Schwab finds improper trading in funds
SEC, state regulators may fight over enforcement turf
By LANDON THOMAS JR. New York Times
Saturday, November 15, 2003
Charles Schwab, the discount broker that revolutionized the mutual fund industry, said Friday that it had uncovered evidence of improper mutual fund trading in both its supermarket of funds and a fund family of a subsidiary, U.S. Trust.
Through an internal investigation, Schwab has found its sales force may have allowed professional investors like hedge funds to trade mutual fund shares after the market closed and to engage in short-term trading of its Excelsior funds, a fund family of U.S. Trust, a spokesman for the company said Friday.
The Schwab news comes a day after the PBHG fund group forced out its co-founders because of improprieties in fund trading and after Putnam Investments agreed to make a host of changes in its business practices to settle a suit with federal regulators.
American Express, Legg Mason and Wachovia also said they had been subpoenaed in the widening mutual fund investigations that have already led to the departures of key executives at Bank of America, Putnam and Menomonee Falls-based Strong Capital Management Inc.
Putnam still a target
New York state regulators and the Securities and Exchange Commission are investigating Schwab, along with many other companies. But a rift between them appears to be growing wider, as they disagree over whether to reach quick resolutions or push for tougher punishment to restore investor confidence. As the scandal spreads to many companies, an escalating turf war could become a drain on resources, with regulators unleashing competitive lawsuits.

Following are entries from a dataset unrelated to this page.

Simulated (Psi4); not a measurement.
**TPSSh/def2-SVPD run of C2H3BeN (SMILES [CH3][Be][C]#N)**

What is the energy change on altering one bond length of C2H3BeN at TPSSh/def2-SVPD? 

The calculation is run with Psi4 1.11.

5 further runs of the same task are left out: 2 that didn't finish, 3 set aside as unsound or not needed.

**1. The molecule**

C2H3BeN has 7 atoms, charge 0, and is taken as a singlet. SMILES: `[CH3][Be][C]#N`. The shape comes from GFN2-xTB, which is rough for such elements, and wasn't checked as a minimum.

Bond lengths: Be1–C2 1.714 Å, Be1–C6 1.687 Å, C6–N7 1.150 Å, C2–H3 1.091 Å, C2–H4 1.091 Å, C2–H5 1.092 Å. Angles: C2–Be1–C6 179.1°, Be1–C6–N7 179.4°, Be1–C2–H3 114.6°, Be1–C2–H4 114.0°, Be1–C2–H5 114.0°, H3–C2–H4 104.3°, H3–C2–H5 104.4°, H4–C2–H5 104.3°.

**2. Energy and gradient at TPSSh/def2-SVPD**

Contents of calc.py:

A day after federal regulators reached a settlement with Putnam Investments, the New York attorney general, Eliot Spitzer, said Friday that his investigation of Putnam was continuing and that he was not close to a settlement with the fund company. A Massachusetts regulator said he too would continue to pursue a case against Putnam.
The investigation of trading abuses at Schwab may be a crucial testing ground to determine whether state and federal regulators can cast aside professional and procedural differences. Both groups say they wish to protect investors who have suffered at the hands of mutual funds that made special trading arrangements for prized institutional clients.
In a speech in Albany, N.Y., on Friday, Spitzer, whose investigation of collusive fund trading abuses prompted the SEC’s entry, described the commission’s recent settlement with Putnam as duplicitous and questioned whether his office would be able to work with the SEC in the future.
“Every rock you turn over in this industry you find vermin,” Spitzer said. “The SEC has not turned over a pebble. They just don’t know how to negotiate a meaningful resolution.”
Spitzer used his own leverage as a prosecutor to force the investment banking industry to pay $1.4 billion and to agree to changes in how it does business in a joint settlement with the SEC. He now contends that the SEC may be missing a similar opportunity to force change in the $7 trillion mutual fund industry, change that could lead to lower fees and increased disclosure.
Acting without state officials, the SEC and Putnam settled a complaint that the company allowed its employees to trade rapidly in and out of its funds. Regulators say the practice, called market timing, is not in the best interest of long-term shareholders. Under a partial settlement, the fund company, a unit of Marsh & McLennan based in Boston, agreed to a number of governance reforms, including the addition of independent directors and the restriction of employee fund trades.
It did not reach an agreement yet on a fine, though Putnam did admit guilt for the purposes of a penalty. The amount of money lost by investors will help determine the penalty, and though it may have been only pennies per share for individuals, it may have amounted to substantial profits for those favored clients allowed to conduct market timing.
For Spitzer, the promised changes at Putnam are window dressing; he says that Putnam should be forced to return the excessive fees it charged investors.
SEC defends settlement
On Friday, Stephen Cutler, the director of the SEC’s enforcement division, defended the Putnam settlement, arguing that the widespread evidence of trading abuses necessitated quicker settlements.
“I feel an urgency,” Cutler said. “The widespread misconduct needs to be addressed now. The prosecutor and I may not see eye to eye, but we do share the same goal in protecting the investor.”
Schwab, through its vast supermarket, offers individual investors the opportunity to invest in more than 2,000 mutual funds, and in many ways it is the nexus of the many-faceted relationship between fund companies and the small investor.
Any evidence that illegal fund trading occurred at this level is sure to come as a shock to the 3.5 million Schwab clients who browse through its marketplace looking for the right fund to buy.
A spokesman said on Friday that an internal investigation of more than 34 million fund trades found that a small number of mutual fund trades may have been processed after 4 p.m., and some professional investors may have been allowed to change orders after the end of the day’s trading.